On May 11, 2016 I posted an article describing the source of economic value. I revisit that subject because of its vital importance to economic reasoning.
In this post I will respond to some questions which have arisen since I posted that article more than two years ago. I’m sure that these questions are not all-inclusive. Thus, I will address the source of value when it becomes pertinent to other topics on this blog.
Validation of Source
How do we know that individuals are the only source of value?
Of all the sources that have been proposed for economic value, only the individual as the sole source holds up to logical scrutiny. Every other source, whether it be intrinsic value, labor input, or production cost, require some modification when looked at in detail. The only element consistently involved in the determination of value consists of individual people.
Economic goods seem to have different values under different circumstances and different uses. This fact negates the validity of any intrinsic value.
The production of nearly identical economic goods can require vastly different degrees of labor in terms of time and quality. Thus, no consistency exists in the labor theory of value.
Different producers of nearly identical economic goods can have significantly different cost structures. The cost of production theory of value also fails logical tests.
On the other hand, the existence of value always involves individuals.
Use or Exchange
Is there a difference between use value and exchange value?
Some theorists have attempted to distinguish between “use value” and “exchange value.” From the standpoint of source these distinctions make no difference. From the standpoint of the individual “exchange” consists of just another form of use. This provides yet another consistency in advocating that individuals provide the only source of economic value.
Value of Money
Does money have a different source of value than other economic goods?
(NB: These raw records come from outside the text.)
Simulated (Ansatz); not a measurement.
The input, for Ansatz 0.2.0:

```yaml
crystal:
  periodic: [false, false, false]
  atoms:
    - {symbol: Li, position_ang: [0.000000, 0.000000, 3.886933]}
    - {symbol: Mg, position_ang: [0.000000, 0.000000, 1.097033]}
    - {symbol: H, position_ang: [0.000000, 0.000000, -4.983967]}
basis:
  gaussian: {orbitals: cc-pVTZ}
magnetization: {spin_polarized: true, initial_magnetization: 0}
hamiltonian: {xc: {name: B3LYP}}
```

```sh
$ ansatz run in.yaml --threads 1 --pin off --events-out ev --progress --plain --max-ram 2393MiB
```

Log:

Some people have the mistaken impression that money has a different source of value than other economic goods. This could not be further from the truth, for money consists of just another economic good (or the claim for an economic good.) The only significant difference on this good is that it’s held for the purpose of indirect exchange. It has, however, exactly the same source of value as does any other economic good.
Having a logically consistent source of economic value plays a critically important role in the development of logically consistent economic theory.
The development of reliable theories in any field of study relies on consistent fundamental premises. The same applies to the source of value in the development of any reliable economic theory. The only consistently fundamental premise in the development of theories of value consists of individuals as the source of value.
I shall return to the importance of this fact many times in the course of my blog entries.